The Daily Demarche
Wednesday, June 08, 2005
1373 years later...
Today marks the anniversary of the death of the prophet Muhammad. Muslims in Iraq celebrated the anniversary of the loss of the founder of the religion whose name means submission by killing 25 people.

Of course, it really is all our fault. Just ask the Boston Globe. Had we, the West, simply minded our own business in the 700's none of this would be happening now:

Given escalations of the war in Iraq together with widely reported instances of Koran-denigration by US interrogators, such trends in Europe make the global war on terror seem expressly a war against Islam. The ''clash of civilizations" seems closer at hand than ever.

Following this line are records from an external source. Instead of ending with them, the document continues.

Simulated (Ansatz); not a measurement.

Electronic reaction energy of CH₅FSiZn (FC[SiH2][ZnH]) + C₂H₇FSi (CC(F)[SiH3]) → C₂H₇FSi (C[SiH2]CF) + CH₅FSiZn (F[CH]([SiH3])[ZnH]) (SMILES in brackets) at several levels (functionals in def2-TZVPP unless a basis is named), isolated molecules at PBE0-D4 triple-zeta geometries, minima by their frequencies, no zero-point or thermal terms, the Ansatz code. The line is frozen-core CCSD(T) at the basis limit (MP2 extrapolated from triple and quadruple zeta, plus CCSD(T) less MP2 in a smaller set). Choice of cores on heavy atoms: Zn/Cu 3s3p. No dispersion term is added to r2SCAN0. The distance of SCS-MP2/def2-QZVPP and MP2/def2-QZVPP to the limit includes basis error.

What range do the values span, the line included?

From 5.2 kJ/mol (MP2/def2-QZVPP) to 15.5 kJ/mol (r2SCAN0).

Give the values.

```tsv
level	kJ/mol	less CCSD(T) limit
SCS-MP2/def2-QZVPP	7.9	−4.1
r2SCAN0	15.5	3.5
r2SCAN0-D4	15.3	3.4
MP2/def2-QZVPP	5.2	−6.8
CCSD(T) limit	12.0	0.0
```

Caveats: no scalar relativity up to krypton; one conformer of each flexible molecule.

To make sense of this dangerous condition, it can help to recall some of the forgotten or misremembered history that prepared for it, from the remote origins of the conflict to its manifestations in the not so distant past. As the story is usually told in Europe and America, the problem began when a jihad-driven army of ''infidel" Saracens, having brutalized Christians in the ''Holy Land," threatened ''Christendom" itself with conquests right into the heart of present-day France. Charles Martel is the hero of primal European romances because he defeated the Muslim army near Tours in 733. But for Martel, Edward Gibbon wrote, ''the Koran would now be taught in the schools of Oxford."


Across subsequent centuries, in the European memory, Islam posed the great threat to the emerging Christian order. But was that so? Lombards, Normans, Vikings, forces from the Slavic east, and violent contests among Christians themselves all wreaked havoc in Europe, even in Martel's time. As I learned from the historian Tomaz Mastnak, the threat from the Saracens was one among many. It was defined as transcendent only with the later Crusades, when Latin Christian armies set out to rescue that ''Holy Land" and roll back Islamic conquests. The crusading impulse presumed a demonizing of Saracens that was justified neither by the threat they actually posed nor by their treatment of Christians in Palestine. Indeed, chronicles of the earlier period take little or no notice of the religion of Saracens. Religious co-existence, famous in Iberia, was a mark of other lands conquered by Arabs. Europe's initiating ''holy war" with Islam, that is, was based on flawed intelligence, propaganda, and threat exaggeration.

The poison flower of the Crusades, with their denigrations of distant cultures, was colonialism. The dark result of European imperial adventuring in the Muslim world was twofold: first, the usual exploitation of native peoples and resources, with attendant destruction of culture, and, second, the powerful reaction among Muslims and Arab populations against colonialism, a reaction that included an internal corrupting of Islamic traditions. The accidental wealth of oil in the Middle East made both external exploitation and internal corruption absolutely ruinous. The political fanaticism that has lately seized the Arab Islamic religious imagination (exemplified in Osama bin Laden) is rooted more in a defensive fending off of assault from ''the West" than in anything intrinsic to Islam. The American war on terror, striking the worst notes of the old imperial insult, only exacerbates this reactionary fanaticism (generating, for example, legions of suicide bombers).

So if I understand this correctly, a generation of German's, some still alive, that killed 6 million plus Jews and caused the deaths of countless millions of others should be forgiven. But acts of religous war that are more than 1270 years in the past merit the reactions we see from Islamofascists today.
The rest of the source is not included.